| My two cents: - UX designers that are actually good at their job seem to rarer than good programmers - Hence the pool that would or could contribute to FOSS is smaller - Getting UX changes in is likely something that maintainers don't really like, because it's harder and more time consuming to review (eg. the code you can just look at, but to review a .XML UI you need to apply patches, compile/build, play with it etc.), also UI changes will almost certainly require a bunch of code changes, so if you're changing a ton of lines to "improve UX", then it's not really a great incentive for a maintainer to invest his time into merging that (because it's "just UX"). UX also tends to be opinionated, the guy who wrote the interface originally probably has no issues using it himself, but is probably somewhat opposed-by-default to changing it (works for me™). Also, if the UX human isn't also a good coder she probably needs to find someone who works with her to make the necessary code changes to support her UX changes, which would be quite challenging in many projects. (Why would I invest a lot of time to work with someone - that I don't know, has no reputation in the project - on something where maintainers will probably not give some sort of "yeah we'll merge that"-waiver?). - Good UX has a lot to do with consistency. So fixing up an inconsistent project will mean tons of changes, exacerbating all the issues above. It might be as big a change as porting to a different language or framework. How likely is maintainer acceptance for such changes? So unless there is a process for doing UX in a project, and all the project maintainers back the process, and the process is actually somewhat sane, it's unlikely that it'll work out. This might mean things like having an UX review queue and UX review for new interfaces. Imposing strict UX guides on code/feature contributions might also deter contributions. So you also have to balance these things. |
That's also assuming that you have an XML or designer friendly UI toolkit at all. A lot of Open Source is built with GUI toolkits that use essentially 100% code and don't have good designer-friendly tooling (because the programmers were busy scratching other needs first). That definitely narrows a lot of designer input to designers that also can code.

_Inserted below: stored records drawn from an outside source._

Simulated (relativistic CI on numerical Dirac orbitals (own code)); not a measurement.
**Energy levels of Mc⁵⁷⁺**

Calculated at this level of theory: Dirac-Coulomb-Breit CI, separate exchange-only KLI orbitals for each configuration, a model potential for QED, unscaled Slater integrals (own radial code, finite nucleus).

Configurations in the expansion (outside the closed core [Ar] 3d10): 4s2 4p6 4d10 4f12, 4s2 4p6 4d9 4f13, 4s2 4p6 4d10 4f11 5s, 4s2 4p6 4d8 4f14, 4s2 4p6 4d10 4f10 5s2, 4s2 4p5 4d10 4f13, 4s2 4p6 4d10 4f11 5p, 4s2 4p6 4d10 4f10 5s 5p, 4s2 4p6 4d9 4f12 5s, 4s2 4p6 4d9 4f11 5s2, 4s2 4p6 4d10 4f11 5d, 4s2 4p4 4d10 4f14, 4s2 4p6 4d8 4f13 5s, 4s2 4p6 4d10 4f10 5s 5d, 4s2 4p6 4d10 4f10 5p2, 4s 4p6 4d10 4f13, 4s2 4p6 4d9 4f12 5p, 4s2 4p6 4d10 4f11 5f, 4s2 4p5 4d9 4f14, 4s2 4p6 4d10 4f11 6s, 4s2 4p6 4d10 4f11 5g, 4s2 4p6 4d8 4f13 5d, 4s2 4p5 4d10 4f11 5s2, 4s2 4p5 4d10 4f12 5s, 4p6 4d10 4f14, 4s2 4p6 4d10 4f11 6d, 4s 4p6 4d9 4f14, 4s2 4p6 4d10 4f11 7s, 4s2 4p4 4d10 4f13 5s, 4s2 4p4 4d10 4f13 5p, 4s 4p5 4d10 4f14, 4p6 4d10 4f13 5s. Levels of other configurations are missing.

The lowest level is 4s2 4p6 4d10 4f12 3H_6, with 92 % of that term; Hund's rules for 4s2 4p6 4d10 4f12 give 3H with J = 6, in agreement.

A lot of people give Electron flak, but if there is one benefit to Electron becoming more common in the wild for open source projects, its the relatively much more designer friendliness of HTML/CSS(/SVG/etc) as opposed to classical C++ macros and duct tape UI toolkits.
For that matter, and bringing things a bit more on topic, I'd think Inkscape could be a good application to "dogfood" their own tool and own code a bit further and build more of their UI/UX elements in SVG itself. (Maybe even in a way that others could piggy back off of for future applications.)